EMBUTIDOS WITH 14TH CENTURY CHICKEN AU BROU RECIPE

Stuffing a Chicken
Photo by: Lord-Williams
fferciment L.farcimina (from farcio, is; fartum, stuffing), 
relleno, Cat fferçiment, L. farcimina
(from farcio, is; fartum, stuffing),  isicia, MEng fars (ure), Eng. forcemeat, stuffing, ground meat, animal organs, vegetables and other ingredients used as a filling for animals intestines or stomachs, as stuffing or garnish made into meatballs, called ryschewys in MEng, see abóndigas.

The Greeks were the first known to make forcemeat in the 8th or 9th C B.C. The Romans developed more types and took their recipes to the lands they conquered. Apicius gives seven recipes using pawns, sausage, pork liver, brains and meat but it was not until the Middle Ages that forcemeat was seasoned with herbs and spices.

The Anón Al-Andalus frequently uses poultry for forcemeat stuffing. One recipe calls for meatball forcemeat with almonds and pine kernels to stuff a gut but does not specify the type of meat.


Sent Soví provides several recipes for forcemeat. One is bacon with entails used to stuff peacock or pheasants. Another is not described as apparently it was common to stuff goat or pig’s stomachs with the entire animal and this was roasted on a spot.

Anón Al-Andalus does not give details for stuffing a ram’s stomach either. Another recipe calls for lamb or lungs.

Nola gives a recipe with chicken and almonds and another for rabbit with liver, bread and egg yolk stuffing. A third is made with almonds, sugar and rosewater for turnovers. Marzipan and other sweets also were used. What Englishman has not had a mincemeat pie?

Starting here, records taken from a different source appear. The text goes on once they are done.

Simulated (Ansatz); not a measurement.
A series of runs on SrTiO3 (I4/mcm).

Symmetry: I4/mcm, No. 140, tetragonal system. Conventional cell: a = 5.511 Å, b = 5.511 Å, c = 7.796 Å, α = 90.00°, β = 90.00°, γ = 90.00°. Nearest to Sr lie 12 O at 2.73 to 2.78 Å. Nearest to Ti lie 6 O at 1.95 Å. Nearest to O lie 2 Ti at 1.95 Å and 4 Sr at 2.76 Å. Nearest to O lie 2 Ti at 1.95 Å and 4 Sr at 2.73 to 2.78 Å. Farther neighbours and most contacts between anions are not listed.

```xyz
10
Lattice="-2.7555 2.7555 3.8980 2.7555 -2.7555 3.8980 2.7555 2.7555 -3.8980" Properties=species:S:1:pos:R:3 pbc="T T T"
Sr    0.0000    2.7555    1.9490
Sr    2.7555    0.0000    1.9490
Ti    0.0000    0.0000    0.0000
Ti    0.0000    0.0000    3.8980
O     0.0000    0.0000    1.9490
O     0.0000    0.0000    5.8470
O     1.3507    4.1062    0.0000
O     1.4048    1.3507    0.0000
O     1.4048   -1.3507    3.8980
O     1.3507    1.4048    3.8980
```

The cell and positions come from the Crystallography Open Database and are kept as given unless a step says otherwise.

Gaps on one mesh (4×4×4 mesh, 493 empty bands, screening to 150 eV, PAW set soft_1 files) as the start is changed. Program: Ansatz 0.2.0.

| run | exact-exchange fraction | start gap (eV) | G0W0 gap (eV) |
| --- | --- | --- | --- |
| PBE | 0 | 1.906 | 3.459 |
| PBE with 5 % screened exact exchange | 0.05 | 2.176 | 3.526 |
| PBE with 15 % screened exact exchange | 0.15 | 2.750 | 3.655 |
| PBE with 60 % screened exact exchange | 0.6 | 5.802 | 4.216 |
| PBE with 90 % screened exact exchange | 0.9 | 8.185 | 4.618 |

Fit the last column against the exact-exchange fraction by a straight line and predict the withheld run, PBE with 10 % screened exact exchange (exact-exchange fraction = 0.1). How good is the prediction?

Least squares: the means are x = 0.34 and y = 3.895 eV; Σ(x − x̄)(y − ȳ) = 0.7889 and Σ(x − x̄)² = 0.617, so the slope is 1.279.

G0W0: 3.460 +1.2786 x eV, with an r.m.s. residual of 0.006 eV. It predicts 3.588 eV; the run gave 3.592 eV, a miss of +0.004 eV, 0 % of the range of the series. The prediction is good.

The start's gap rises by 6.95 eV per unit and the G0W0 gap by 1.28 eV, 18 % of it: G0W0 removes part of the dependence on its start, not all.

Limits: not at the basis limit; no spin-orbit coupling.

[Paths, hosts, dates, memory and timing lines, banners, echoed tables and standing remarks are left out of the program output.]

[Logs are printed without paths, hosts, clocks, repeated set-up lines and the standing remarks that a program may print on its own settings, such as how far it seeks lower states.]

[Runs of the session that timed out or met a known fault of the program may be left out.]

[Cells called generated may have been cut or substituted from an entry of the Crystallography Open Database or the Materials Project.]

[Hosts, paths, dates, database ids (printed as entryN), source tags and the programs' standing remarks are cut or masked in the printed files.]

[Anón/Grewe. 1982 I:63:X:69:CXXII:113; Anón/Huici.1966: 25: 27-28: 63: 46-47: 77: 55 etc; Apicius/Flower. 1958:II:I:1-7:61-64; Curye. 1985:180; ES: Sausage. Jun 22, 07; Nola. 1989:xviii-4:xlix-2:liiii-3; Pullar. 1970:97; and Serradilla. 1993:147]

CHICKEN AU BROU ADAPTED FROM SENT SOVÍ # LXI, QUI PARLA CON SE APARELLEN OQUES E CAPONS, E LA SALSA QUE S’I FFA AB LET DE AMELLES AB MUYOLS D’OUS
p. 105[1]

A Novelty Sauce All Guests will Savour
Photo by: Lord-Williams
Ingredients

1 whole chicken
salt
pepper

For the stuffing:

1 garlic head, peeled and minced
1 c raisins sliced in half
¼ c solid fat diced
1 bay leaf
1 tsp cinnamon
1 tsp salt
1 tbsp olive oil
1 c white wine

Almond Milk And Egg “Mujols” Sauce:

1 c almond milk[2]

2 hard boiled egg yolks
1 tsp ginger
2 tsp saffron crushed
¼ c breadcrumbs
2 tbsp honey

A Chicken to Remember
Photo by: Lord-Williams
Preparation

Wash and pluck chicken and rub inside and out with salt and pepper. Tie the legs and wings and insert a spit through the chicken.

PREHEAT OVEN TO 350ºF/175ºC

Roast the chicken to 20-30 minutes until the coat is toasted.

For the Stuffing:

Mix garlic, raisins and fat and stuff cavities in the breast and neck with this. Sow them shut with a string. Put bay leaf, cinnamon, salt, olive oil and wine in a pan. Add the chicken and cover with water. Bring to a boil and reduce heat to gently boil it until very tender. It should take about 30 minutes. 

Remove the chicken from pan and drain off excess broth. Remove the string from the cavity and spoon out the stuffing. Carve the chicken as per Villena's instructions: removing the wings, legs and thighs and slicing the breast. Place on a platter with the stuffing on the side.

Sauce:

While the chicken is boiling, make almond milk using broth from the chicken. Dilute saffron in a little broth. Add that with the ginger to the almond milk. Mash egg yolks and mix them in the almond milk. Simmer for about 20 minutes. Slowly mix in breadcrumbs until the liquid is thick like gravy. Before serving add honey and pour the sauce into a gravy boat.



[1] For a slightly different version of the same recipe see blog titled Al Brou published November 17, 2010.
[2] See blog titled almejas published August 10, 2011 for recipe. Use 1/2 cup almonds and 1 c chicken broth.